Openness as a Value

Several months ago I received an invitation to contribute a brief Foreword to a book Patrick Blessinger and TJ Bliss were editing. Open Education: International Perspectives in Higher Education is now available in print and online under a CC BY license.

I’m excited to share the Foreword with you now that the book has been published. These few paragraphs sum up my feelings about openness, perhaps better than anything else I have written.


 

The last several decades have seen dramatic changes to education. Our fundamental accounts of learning have broadened from purely behavioral explanations to include cognitive, social, constructivist, and connectivist perspectives. The tools we use to support learning have broadened from books, paper, and pencils to include computers of all shapes and sizes, networks, and a wide range of static and interactive digital resources. The institutions we use to support learning have broadened to include those that are public and private, large and small, accredited and not, online and on campus. The values of the institutions that support learning have broadened as well, including a new recognition of the critical role diversity plays in a facilitating a vibrant, evolving ecosystem of ideas and benefits to society.

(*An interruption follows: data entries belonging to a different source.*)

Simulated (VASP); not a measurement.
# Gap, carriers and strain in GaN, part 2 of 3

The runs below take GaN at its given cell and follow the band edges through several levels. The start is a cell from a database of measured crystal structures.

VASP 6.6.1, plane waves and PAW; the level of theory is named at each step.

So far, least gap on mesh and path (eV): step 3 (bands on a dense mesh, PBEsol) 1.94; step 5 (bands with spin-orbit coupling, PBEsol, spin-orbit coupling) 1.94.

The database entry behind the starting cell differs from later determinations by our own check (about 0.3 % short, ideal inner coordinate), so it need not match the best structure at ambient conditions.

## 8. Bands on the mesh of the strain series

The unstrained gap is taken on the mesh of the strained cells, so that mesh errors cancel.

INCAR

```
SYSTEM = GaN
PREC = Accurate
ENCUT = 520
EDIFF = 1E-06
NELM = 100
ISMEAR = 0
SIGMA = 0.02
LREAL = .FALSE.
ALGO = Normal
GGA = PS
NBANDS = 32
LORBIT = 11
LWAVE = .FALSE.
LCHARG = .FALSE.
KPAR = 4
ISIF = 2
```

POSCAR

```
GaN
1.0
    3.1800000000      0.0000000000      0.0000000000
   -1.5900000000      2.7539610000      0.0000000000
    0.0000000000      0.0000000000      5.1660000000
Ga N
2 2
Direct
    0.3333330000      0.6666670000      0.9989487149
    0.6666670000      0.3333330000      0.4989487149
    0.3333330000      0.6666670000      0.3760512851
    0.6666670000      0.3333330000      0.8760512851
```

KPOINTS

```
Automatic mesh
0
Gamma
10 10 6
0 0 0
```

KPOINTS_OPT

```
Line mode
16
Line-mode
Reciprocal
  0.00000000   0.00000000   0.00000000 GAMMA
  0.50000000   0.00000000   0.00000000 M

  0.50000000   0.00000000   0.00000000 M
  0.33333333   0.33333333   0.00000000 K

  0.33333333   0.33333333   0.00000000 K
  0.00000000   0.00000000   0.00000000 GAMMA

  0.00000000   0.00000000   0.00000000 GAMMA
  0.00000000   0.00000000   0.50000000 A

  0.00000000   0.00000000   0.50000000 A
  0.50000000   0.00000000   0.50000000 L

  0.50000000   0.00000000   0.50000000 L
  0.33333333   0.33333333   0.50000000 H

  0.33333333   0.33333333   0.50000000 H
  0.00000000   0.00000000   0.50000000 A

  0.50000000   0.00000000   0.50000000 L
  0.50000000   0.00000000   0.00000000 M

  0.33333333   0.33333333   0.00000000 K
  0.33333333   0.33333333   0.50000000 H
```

Where do we position openness in a narrative of the evolution of education? Openness has little to contribute to our fundamental accounts of learning. The foundational role of open licenses in open education might suggest that openness be considered a tool we use to support learning. The inclusion of “open” in the names of institutions might suggest that openness describes a type of institution. However, these simplistic, impoverished views underestimate openness, confusing its everyday implements with its deeper nature.

When properly understood, openness is a value – like diversity. In fact, I believe diversity is one of the best metaphors for understanding the place of openness in education. Decades ago, the value of diversity in the educational enterprise was deeply underappreciated and education was the worse for it. Over a period of years, we have slowly improved education’s recognition of the crucial contributions of diversity through a coordinated effort comprised of campus conversations, workshops, trainings, initiatives, and a range of other memetic vehicles. Where administrators, faculty, staff, and students have truly internalized the value of diversity, they act in ways that allow everyone around them to enjoy the benefits of diversity.

As I ponder the core beliefs embodied in openness (considering openness as a value), I return again and again to sharing and gratitude. I share because others have shared with me, and sharing with others seems the most appropriate way to express gratitude for what I have received. Like Newton, I recognize that if I have seen further it is by standing on the shoulders of giants. Should I then, from my heightened station, fight to prevent people from standing on my shoulders? Or do I have an obligation to those before and after me to leverage every means available to me, including modern technologies and open licenses, to enable as many people to stand there as possible? And is it not true that the more people we can help make their way atop our shoulders, and the faster we can enable others to climb atop theirs, the sooner we can solve global wicked problems like poverty, hunger, and war that threaten all humanity?

When administrators, faculty, staff, and students embrace the value we call openness they create, share, and use open educational resources. They publish their research in open access journals. They employ open pedagogies and other open educational practices. They reward and recognize those in their institutions who engage in these behaviors and others that embody the ideals of sharing and gratitude. They work to remove barriers, remove obstacles, and remove friction from pathways to learning for all. Out of their deep gratitude for what others have shared with them, intellectually and in other ways, they do everything in their power to share with others.

The importance of openness in education is only now beginning to be appreciated, and I hope this volume can increase the pace of its spread. This volume contains stories of people and institutions around the world acting in accordance with the value of openness, and relates the amazing results that come from those actions. I hope it will inspire you. I hope that as you read these stories you will feel an inward stirring of gratitude for what you have received from those giants who went before us, and that out of the rich soil of that gratitude will grow a commitment to share – a commitment to openness.